On Friday the 20th October 2017 the Criminal Cases Review Commission (CCRC) complied with a Discovery Order from Belfast High Court to release secret papers relied upon to quash the convictions of the last man in Northern Ireland to receive the death penalty in 1973.
Liam Holden was arrested at the age of 18 on the 16th October 1972. He was detained by members of the Parachute Regiment at Blackmountain Barracks in Belfast for almost 7 hours. While in military custody he was subjected to physical ill treatment, hooding, threats to kill at gunpoint and water boarding. The torture techniques were used to coerce a short false confession to the murder of a soldier. Private Frank Bell, a member of the 2nd Battalion of the Parachute Regiment, was shot while on foot patrol in Springhill Avenue on the 17th September 1972, one month before Liam Holden was arrested.

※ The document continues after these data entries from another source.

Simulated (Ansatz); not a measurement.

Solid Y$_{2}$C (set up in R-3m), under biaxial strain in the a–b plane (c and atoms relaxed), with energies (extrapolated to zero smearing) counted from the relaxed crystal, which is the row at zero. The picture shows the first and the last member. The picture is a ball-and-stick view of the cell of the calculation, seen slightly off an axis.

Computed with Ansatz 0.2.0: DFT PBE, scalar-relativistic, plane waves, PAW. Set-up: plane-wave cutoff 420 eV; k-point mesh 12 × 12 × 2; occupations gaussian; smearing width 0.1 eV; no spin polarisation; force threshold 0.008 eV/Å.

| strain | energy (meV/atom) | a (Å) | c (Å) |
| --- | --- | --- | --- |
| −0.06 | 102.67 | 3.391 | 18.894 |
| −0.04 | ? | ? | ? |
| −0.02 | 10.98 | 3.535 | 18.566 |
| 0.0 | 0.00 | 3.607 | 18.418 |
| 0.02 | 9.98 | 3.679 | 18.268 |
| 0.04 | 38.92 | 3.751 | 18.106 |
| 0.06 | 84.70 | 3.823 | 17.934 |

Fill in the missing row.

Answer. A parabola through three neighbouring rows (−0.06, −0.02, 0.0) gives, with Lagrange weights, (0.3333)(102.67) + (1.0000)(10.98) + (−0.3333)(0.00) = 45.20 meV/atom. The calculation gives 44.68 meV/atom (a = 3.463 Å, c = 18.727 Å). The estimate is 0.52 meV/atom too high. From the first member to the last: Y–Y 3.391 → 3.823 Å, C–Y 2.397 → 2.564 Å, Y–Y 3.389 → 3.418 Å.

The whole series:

Mr Holden was prosecuted for the murder solely on the basis of the one paragraph false confession. He challenged the evidence at trial 6 months later, gave evidence in his own defence alleging the torture and called alibi witnesses. He was convicted by a jury after a 4 day trial at Crumlin Road Courthouse in April 1973. The judge imposed the death penalty. He spent 4 weeks under 24 hour watch in the Condemned Man cell in Crumlin Road jail until the death penalty was commuted to a life sentence in May 1973. He served 17 years in custody and was subject to licence restrictions for 23 years. He is now pursuing the Ministry of Defence and PSNI for civil proceedings in relation to the events which overshadowed 45 years of his adult life.
The CCRC referred the unsafe convictions back to the NI Court of Criminal Appeal in 2009, on the basis of new evidence. The Court of Appeal quashed the convictions on the 21st June 2012. The secret papers which the CCRC relied upon in 2009 have now been obtained by Mr Holden’s legal team as discovery in the civil proceedings.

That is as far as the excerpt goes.